Changing electrs's Database Backend (Part 1/7)
Introduction
In this series I'm going to talk about my project in Summer of Bitcoin. This is the first part of what's gonna be seven blog posts about my progress through the project. I'm going to explain what is it that I aim to achieve and my though process throughout the duration of the project. Let's start by introducing the project.
What is electrs?
electrs is an efficient re-implementation of Electrum Server. An Electrum Server serves requests to the Electrum Wallet. Now, let's shift out attention to Bitcoin wallets. A Bitcoin wallet is a piece of hardware/software that stores cryptographic keys to allow you to access your coins or make transactions. It's similar to the wallets we use in the real world. To understand how wallets get your balance or do any of their functionality we have to talk about Bitcoin UTXO.
Bitcoin UTXO
Transactions are at the heart of Bitcoin. As a matter of fact, the whole point of Bitcoin is to create and validate transactions. At its core the most important building block of Bitcoin Transactions is the UTXO (Unspent Transaction Output) set. From the Mastering Bitcoin Book:
UTXO are indivisible chunks of bitcoin currency locked to a specific owner, recorded on the blockchain, and recognized as currency units by the entire network.
In Bitcoin there is no concept of balance. If you receive a transaction you don't "increase" your balance, you just have a new UTXO owned by you.
Which brings us to the question: how do I get my balance?
In order to do so you need to query all the UTXO owned by you. And in turn you need to sequentially scan the entire set of UTXO. This is -- by nature -- a computationally expensive operation. To help with this, a process known as indexing is used to organize the UTXOs in a different structure to efficiently query it.
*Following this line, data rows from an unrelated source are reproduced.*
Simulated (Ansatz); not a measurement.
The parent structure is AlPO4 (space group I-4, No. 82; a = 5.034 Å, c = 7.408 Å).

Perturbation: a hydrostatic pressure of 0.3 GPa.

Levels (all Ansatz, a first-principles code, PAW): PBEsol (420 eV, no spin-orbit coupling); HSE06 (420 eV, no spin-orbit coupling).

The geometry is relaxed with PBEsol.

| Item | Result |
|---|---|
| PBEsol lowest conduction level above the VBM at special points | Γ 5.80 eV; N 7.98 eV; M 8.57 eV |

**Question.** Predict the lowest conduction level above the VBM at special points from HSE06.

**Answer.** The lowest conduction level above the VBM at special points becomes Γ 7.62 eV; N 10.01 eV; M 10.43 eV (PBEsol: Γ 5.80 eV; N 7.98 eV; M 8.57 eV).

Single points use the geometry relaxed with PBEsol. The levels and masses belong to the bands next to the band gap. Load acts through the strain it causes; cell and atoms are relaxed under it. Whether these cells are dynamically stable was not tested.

This is the heart of my project. Choosing the correct index structure for Bitcoin blocks and storing it in a Database. The choice of database here is as important as the index structure. There are two major classes of databases OLTP and OLAP. One is optimized for processing a lot of transactions and the other is optimized for write-intensive workloads. The second one is of interest to us here because it's the workload we are optimizing for. Theses databases usually choose a data structure known as LSM (Log Structured Merge Tree) that uses sequential writes to avoid the cost of Random IO.
electrs's Database
The Database electrs currently uses is RocksDB. RocksDB is written in C++. And since electrs is using Rust we need to bind to the foreign code. The RocksDB rust crate already does this. The problem is the C++ build is painfully slow. Plus, it doesn't build on 32-bit ARM systems. Thus, one of this project's goals is to replace RocksDB with another database. To do this we need to understand basic concepts about RocksDB that's used in electrs, and that's the Column Family. A Column Family in RocksDB is a logical partitioning of key-value pairs. It also supports atomic writes across its domain. They can also be configured independently with different parameters. In order to replace RocksDB we need to find a database that supports much of the same logical partitioning. Also to get a sense of the magnitude of the problem we can have a look at the build times taken by each crate in the project.
RocksDB took more than all the other crates combined.
One other thing to take into consideration is the Index Structures used in electrs and if they can be supported in the new Databases. This isn't really an issue given that they are all key-value stores.
Fist Goal of the Project
The first goal of this project is to replace RocksDB with another database that's faster to build and integrates seamlessly with the existing Index structures. It should also build on 32-bit Arm systems. Finally it should be integrated in a clean way into the project in such a way that it's decoupled from the project as to allow other implementation in the future.
For this goal two databases are considered:
- sled
- LMDB
Different crates for each of them should be considered. Also, indexing performance should a top priority.
In order to test build times we are going to use Rust's cargo --timings
parameter that's generally available since version 1.60
. In order to standardize the testing we should add as a CI step. And finally in order to test the indexing performance. Flushes
could be times and reported as a metric to Prometheus.
In the end, it's a trade-off and we have to make a decision. After gathering enough data we will make a decision as to what we should use.